Introducing DRONE, an ethically-bending card game for the guilty American

At first, it was nervous laughter. Not that it was funny, but that’s the way people respond to something unsettling. But since then, you’ve lightened up. You’ve narrowly averted a global catastrophe in Black Ops 2, fighting drones with drones in an adrenaline-drenched finale worthy of Michael Bay. You drunkenly hovered a hobbyist craft around an empty parking lot, and everybody except its owner thought it was a riot when it ran out of juice and slammed to the blacktop. (Oh, right, that was me.) You overheard a guy in the street make a joke about a predator drone and erupt in genuine hilarity.

"Oh, you just killed three women."

“It’s funny because it’s sad, but at some point, it’s just going to be funny,” Sonny Rae Tempest told me about his motivation behind DRONE, a card game that pushes back against the way these ethically-questionable war machines are being treated with nonchalance by the mainstream.

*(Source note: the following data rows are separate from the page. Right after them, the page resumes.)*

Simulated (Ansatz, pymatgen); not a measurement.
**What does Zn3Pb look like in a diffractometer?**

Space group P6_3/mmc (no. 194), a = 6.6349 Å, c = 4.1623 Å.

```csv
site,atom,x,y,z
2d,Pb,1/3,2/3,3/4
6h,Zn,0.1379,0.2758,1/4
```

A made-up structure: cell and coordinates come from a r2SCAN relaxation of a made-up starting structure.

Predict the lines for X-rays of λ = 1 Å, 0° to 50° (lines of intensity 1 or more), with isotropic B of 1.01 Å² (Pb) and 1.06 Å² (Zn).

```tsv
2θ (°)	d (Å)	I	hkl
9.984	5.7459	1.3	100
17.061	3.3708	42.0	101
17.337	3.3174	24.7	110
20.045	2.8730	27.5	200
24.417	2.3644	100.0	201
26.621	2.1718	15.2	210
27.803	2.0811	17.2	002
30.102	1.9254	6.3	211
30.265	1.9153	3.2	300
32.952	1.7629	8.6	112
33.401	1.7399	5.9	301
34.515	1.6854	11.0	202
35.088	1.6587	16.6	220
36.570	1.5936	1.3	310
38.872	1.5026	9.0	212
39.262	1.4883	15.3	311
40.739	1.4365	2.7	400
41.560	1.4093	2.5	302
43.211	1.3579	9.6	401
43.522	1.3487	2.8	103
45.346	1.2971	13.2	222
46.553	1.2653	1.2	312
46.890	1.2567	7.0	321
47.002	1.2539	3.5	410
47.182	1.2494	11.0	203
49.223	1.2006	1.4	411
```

“I was talking with a buddy of mine at work, talking about the whole drone situation, because it’s really been an ongoing conversation. I got really upset at the whole it’s now part of our culture and it’s okay,” says Sonny, who typically programs, for lack of a better term, videogame poems––poetry generated by an Atari, poetry that you can play through, poetry written in the visual language of the barrel-rolling stage in Donkey Kong. “He gave me a little challenge,” he says. “Why don’t you do one of your little game poem deals about drones?”


So Sonny went home and, over the weekend, created DRONE, a game for two that makes use of a traditional pack of playing cards, although he’s selling for $9.99 a deluxe edition with imagery that is more appropriately-themed. In his redesigned deck, instead of clubs and spades and hearts, the suites have been replaced with the symbol for male and for female. By the time you’re halfway through the game, the table is littered with a body count of innocent victims. “That’s ridiculously awful,” was his buddy’s response when he showed him how to play the next week.

“It’s funny because it’s sad, but at some point, it’s just going to be funny."

Sophisticated DRONE isn’t. Sonny admits it’s a “childish” game, more or less Battleship meets the matching game memory, but the ideas cohere into something sinister. Two or more players take on the role of drone pilots, checking off their kill lists (a Jack, a Queen, a King) as they move a drone card across the layout, searching for the targets. Accidents happen, and they happen frequently. “It’s not good to see that kind of play. Even with my kids playing it, as soon as they flipped over the first card, it was, like, ‘Oh, you just killed three women,’” says Sonny. “They were like, ‘ooooh… my god.’” You can just picture their disappointed features crumpling sadly.

On the phone, Sonny talks about how the game is inspired by a satirical cartoon on Saturday Night Live, in which four drones unite in a terrorist-thwarting boy band. Then, he brings up how frequently drone pilots develop PSTD. (According to this month’s Harper’s, one in twelve suffer from mental-health problems.) “I fully understand that,” he says, “but at the same time, just quit your job! You know it’s not right.”

Before settling into desk work, Sonny served in the military for eight years, and knows firsthand the kinds of positions they put people in. “If you feel in your heart it’s not right,” he says, “it doesn’t matter who’s in charge.”